Comparing and making informed decisions#

Content#

Recap of abstract data types introduced
Comparison of implementations
The Java Collections API: The good, the bad and the ugly
Determining the best abstract data type and implementation for a task

Disclaimers#

This session may be heavy in places but will give you some useful insights
Points regarding memory are not absolute due to JVMs (Java Virtual Machines) handling memory differently. Other programming languages may also behave differently.

A note on Typesetting#

Any text in monospaced font explicitly denotes either a Java class / interface (e.g. ArrayList / List) or source code.
There are a number of times these words are used in a more general sense and are not specific to Java.

Abstract Data Types#

List
Set
Map / Dictionary
Graph
Queue
Priority Queue
Double-ended queue
Stack

Some other Abstract Data Types#

Multiset / Bag
Same as a Set, but multiple equal values allowed
Multimap
Same as a Map, but a key can have multiple values
Double-ended priority queue
Double-ended queue, based on a priority

Which data structure is suitable#

Task:
Check a user’s login session is active
Information available:
A user’s session ID and a collection of active session IDs

Question:
What data structure is best suited to the task?

Task:
Retrieve a user’s details by their username
Information available:
A user’s username

Question:
What data structure is best suited to the task?

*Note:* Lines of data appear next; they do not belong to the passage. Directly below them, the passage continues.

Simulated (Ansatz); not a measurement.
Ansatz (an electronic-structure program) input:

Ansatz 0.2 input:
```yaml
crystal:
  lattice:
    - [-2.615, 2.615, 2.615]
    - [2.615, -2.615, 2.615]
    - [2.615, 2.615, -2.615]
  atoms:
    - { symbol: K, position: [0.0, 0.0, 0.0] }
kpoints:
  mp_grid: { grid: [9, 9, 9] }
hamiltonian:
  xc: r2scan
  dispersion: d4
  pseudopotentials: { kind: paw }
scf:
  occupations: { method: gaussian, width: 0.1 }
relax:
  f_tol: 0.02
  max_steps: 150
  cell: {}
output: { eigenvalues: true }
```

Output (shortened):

List - Expected Behaviour#

Duplicates allowed: Yes
Order: Determined by the insertion point
Actions:
- append / prepend to the list
- retrieve from a list
- empty check
Use cases:
- Many, when we want a collection of objects with duplicates and dynamic sizing
- e.g. Storing adjacent nodes in a graph

Set - Expected Behaviour#

Duplicate allowed: No
Order: Depends on implementation. In a standard set, order is not guaranteed.
Actions:
- add value to set
- contains value
- check if empty
Example use cases:
- Retaining visited objects in a depth/breadth-first search of a graph
- Any task where we want a collection but no duplicates

Map - Expected Behaviour#

Duplicate keys allowed: No
Duplicate values allowed: Yes
Order: Depends on implementation
Actions:
- add mapping (key → value)
- retrieve value by key
- empty check
Example use case:
- Lookup tables (mostly)

Graph - Expected Behaviour#

Duplicate allowed: Each ‘vertex’ is unique
Order: Depends on the traversal algorithm
Actions:
- add / remove vertices
- add / remove edges
- get vertex value
- update vertex value
- get vertex neighbours
- adjacency between vertices
Example use cases:
- Social network friendship connections

Queue - Expected Behaviour#

Duplicates allowed: Yes
Order: First In First Out (FIFO)
Actions:
- add to the back of the queue (enqueue)
- remove from the front of the queue (dequeue)
- peek at the front of the queue
- check if empty
Example use cases:
- Process transactions
- Breadth-first search of a graph

Priority Queue - Expected Behaviour#

Duplicates allowed: Yes
Order: Best In First Out (BIFO)
Actions:
- add to the queue with priority
- remove highest-priority from the queue
- peek at the highest-priority element in the queue
- check if empty
Example use cases:
- Process transactions based on priority
- Pathfinding (Dijkstra, A*)

Stack - Expected Behaviour#

Duplicates allowed: Yes
Order: Last In First out (LIFO)
Actions:
- add to the top of the stack (push)
- remove from the top of the stack (pop)
- peek at the top of the stack
- check if empty
Example use cases:
- Undo/redo functionality/Depth-first search of a graph
- Iterative in-order traversal of a binary search tree

List implementations#

There are two common list implementations:
- Array based (ArrayList and Vector)
- Linked list (LinkedList)
Which is best?
- Array-based implementations offer O(1) retrieval for access of any element in the list. However, the array must be resized when full O(n).
- Linked lists offer O(1) time complexity for appending/prepending and retrieval for the head and tail and resizing is not needed.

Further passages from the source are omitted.